Raising Financially Responsible Kids
Admission No. 1: A couple of years ago, I chose not to give my kids allowance. My philosophy was simple. I didn't want them to obsess about money. If they needed something, my thinking went, their father and I would get it for them.
Clothes, shoes, supplies, fees, a little pocket cash, whatever they needed, we'd provide – within reason, of course. The choice not to give an allowance was directed at preserving childhood, at keeping the dark specter of materialism at bay, for as long as possible.
Admission No. 2: I was so wrong. In my philosophizing about providing for all their needs, I failed to account for their endless list of wants – a list that expanded at warp speed when the first kid hit double digits:
"Mom, I want to color my hair purple."
"I want an iPod!"
"Will you get me ..."
"Can I have ..."
"All my friends have one!"
Looking back, I recall that moment, ten years ago, when my then-3-year-old daughter had a nuclear meltdown in the back seat just as we passed our local shopping complex. I should have known then. My husband and I were perplexed at her desperate, screaming demand to "go in that store, NOW!" We eyeballed each other – what could she possibly want at 9:30 p.m.? So we asked her. In a wail that only a hysterical preschooler can muster, our sweet doe-eyed girl gave us a view into the future:
So here we are, in the face of a serious recession, trying to figure out allowances and kick-start a financial education for our 15- and 12 year-olds, all the while mourning the fact that idealism, in this case, was a poor sister to reality.

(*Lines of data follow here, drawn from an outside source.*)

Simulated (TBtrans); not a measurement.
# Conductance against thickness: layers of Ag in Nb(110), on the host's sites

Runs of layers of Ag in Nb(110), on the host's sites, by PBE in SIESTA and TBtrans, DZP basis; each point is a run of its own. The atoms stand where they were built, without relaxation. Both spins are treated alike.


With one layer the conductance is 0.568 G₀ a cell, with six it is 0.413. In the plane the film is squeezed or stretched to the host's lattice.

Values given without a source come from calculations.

We don't have a full-fledged plan hammered out. But in conferring with other parents and a handful of financial whizzes, we are starting to see a clearer path to a fair and successful allowance program.
Surprisingly, none of the parents I interviewed are changing their approach to allowance as a result of the national focus on overspending and financial bailouts, and they are not giving the issue much attention. I think they may be missing the boat here. Still, what I did learn is that there are as many ways of thinking about allowances as people to think them. And no better time to do it.
Getting It All Down in Writing
For Seattleites Pam Baldwin, Don Lee and their daughters Christa, 22 and Jenna, 19, allowance was always serious business.
So serious, in fact, that each girl was required to sign an official contract to seal her monthly allowance deal. The so-called "capitation" contract outlines exactly how much allowance is paid biweekly, what the kids will pay for, how much they must save (and what happens if they don't), the fee assessed against the parents for a late allowance deposit to the bank and strict rules around ATM cards:
• "Child shall not divulge her PIN number to ANYONE under any circumstances. Should this occur, Child will forfeit access to her funds and shall relinquish her ATM card for a period of three months.
• "Should the ATM card become lost or stolen, Parents will be notified immediately so that card shall be cancelled and another issued. Child agrees to pay for replacement card."
Baldwin, an emergency room nurse, and Lee, an artist, created their contract after reading the book Capitate Your Kids by John Whitcomb. Their no-nonsense approach has helped their daughters understand the way money flows in the real world, with all the benefits of good money management along with the consequences of poor management.
"There are not a lot of power struggles around money because the answer is always yes, just figure out a way to do it," says Baldwin. "Hey, if you really have to have that designer whatever ... okay ... you just have to pay for it, and also that expensive shampoo, I won't pay for."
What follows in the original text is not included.